New York seems warm for early January. Yesterday people tossed their Christmas Trees on to the sidewalks to be sent God knows where, but Christmas decorations still hang above Columbus Avenue and in Little Italy, near “my” flat. This morning at Veselka a group of young Russian immigrants came in and sang Christmas carols. The Russian Orthodox calendar must be different than ours, I half remembered. Maybe this would be a magical place to raise a child, I thought. The carolers wore wonderful costumes including a Grim Reaper. Joyousness!
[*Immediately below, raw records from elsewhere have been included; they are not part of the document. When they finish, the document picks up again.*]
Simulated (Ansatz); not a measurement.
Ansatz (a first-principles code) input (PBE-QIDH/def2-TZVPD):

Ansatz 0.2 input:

My fantasy of New York has always been the dirty boulevard of Lou Reed songs. Trash and Vaudeville. But now as the parent I have to reimagine that fantasy. It’s horribly expensive and the school situation seems impossible, people tell me. And what if I lost Cozy on the A Train or in the Museum of Modern Art? (Although there are worse fates for a child.) But then again, she could grow up in the absolute center of the world and sit in cafés on Saturdays in the Village, maybe bumping into Patti Smith. Or John Lennon.

Addendum: I finished M Train on the flight from Newark to Seattle. I was laughing and then crying and then I just wanted to write. Read this book, but be sure to find a good café in which to do it.

Afterword: Well, the job ended up going to some kid fresh out of Harvard. I guess I could have used the blessing from Mother Patti after all.